Central Bank consults on approach to third-country branches
The Central Bank of Ireland has published a consultation paper on its proposed approach to the authorisation and supervision of branches of third-country insurers. The paper includes:
- a policy statement
- a handbook of requirements providing a supervisory framework for third-country branches
- an addendum to the Domestic Actuarial Regime which the Central Bank proposes applying to third-country branches
- draft guidance and a checklist for completing and submitting third-country branch authorisation applications
In its policy statement, the Central Bank explains that its overarching approach to third-country branches is to ensure that policyholders are provided with the same level of protection as they would have with an EEA-authorised insurer. Feedback on the paper is requested by 5 February 2017.
Central Bank publishes information note on major changes to internal models
The Central Bank has published a new Solvency II information note which sets out its approach and expectations in relation to applications seeking approval for major changes (which may include an accumulation of minor changes) to approved internal models and extensions of scope (e.g. to cover new risks). According to the note, the Central Bank’s approach will be similar to the internal model approval process and that the informal pre-application phase will be used whenever possible. Insurers are reminded to engage as early as possible in relation to planned changes.
Central Bank proposes new insurance renewal requirements
On 9 November 2017, the Central Bank published a consultation paper proposing amendments to the Non-Life Insurance (Provision of Information) (Renewal of Policy of Insurance) Regulations 2007. The proposed amendments are based on recommendations from the Cost of Insurance Working Group and include:
- increasing the notice period for renewal notifications from 15 to 20 working days
- requiring a breakdown of premium cost for motor insurance
Submissions on the consultation are invited before 9 February 2018.

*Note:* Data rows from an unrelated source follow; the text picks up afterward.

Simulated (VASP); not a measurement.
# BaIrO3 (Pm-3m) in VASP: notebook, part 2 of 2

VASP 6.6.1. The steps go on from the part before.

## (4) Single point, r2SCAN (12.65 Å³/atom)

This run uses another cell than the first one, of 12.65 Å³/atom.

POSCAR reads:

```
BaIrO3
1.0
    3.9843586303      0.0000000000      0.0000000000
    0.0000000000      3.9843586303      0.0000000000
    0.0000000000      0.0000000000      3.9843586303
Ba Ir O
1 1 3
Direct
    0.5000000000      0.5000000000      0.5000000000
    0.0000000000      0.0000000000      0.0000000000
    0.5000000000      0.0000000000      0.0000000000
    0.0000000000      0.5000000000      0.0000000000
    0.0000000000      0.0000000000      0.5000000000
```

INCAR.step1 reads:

Civil Liability (Amendment) Act 2017 signed into law
On 22 November 2017, the President signed the Civil Liability (Amendment) Act 2017 into law (the Act). Among other matters, the new Act will permit the courts to make periodic payment orders as an alternative to lump sum awards in cases of catastrophic injury. It is expected that the Act will be commenced shortly by the Minister for Justice and Equality.
Update on the Insurance Distribution Directive
On 16 November 2017, the European Parliament Committee on Economic and Monetary Affairs published a letter to the European Commission repeating its call to postpone the application of the Insurance Distribution Directive (IDD) to 1 October 2018. In the meantime, it has been reported that the Council of the European Union has decided not to object to the two Commission Delegated Regulations supplementing the IDD in the areas of:
- information and conduct of business requirements for insurance-based investment products (C2017/6229)
- product oversight and governance (C2017/6218).
The two Delegated Regulations will enter into force 20 days after their publication in the Official Journal of the European Union.
European Commission adopts new Solvency II Implementing Regulations
On 9 November 2017, the European Commission adopted a new Implementing Regulation (EU/2017/2015) on the calculation of technical provisions and basic own funds for the purpose of Solvency II reporting with reference dates from 30 September 2017 until 31 December 2017. On 25 November, the European Commission adopted two further Implementing Regulations amending and correcting previous measures laying down technical standards with regard to:
- the templates for the submission of information to supervisory authorities under Solvency II (EU2017/2189)
- the procedures, formats and templates of the solvency and financial condition report (EU2017/2190)
EU / US bilateral agreement provisionally applied
On 7 November 2017, a notice was published in the Official Journal of the European Union confirming the provisional application of the bilateral agreement between the European Union and the United States on prudential measures regarding insurance and reinsurance. The agreement was signed in September 2017 and covers, among other matters, group supervision and the exchange of insurance information between supervisors.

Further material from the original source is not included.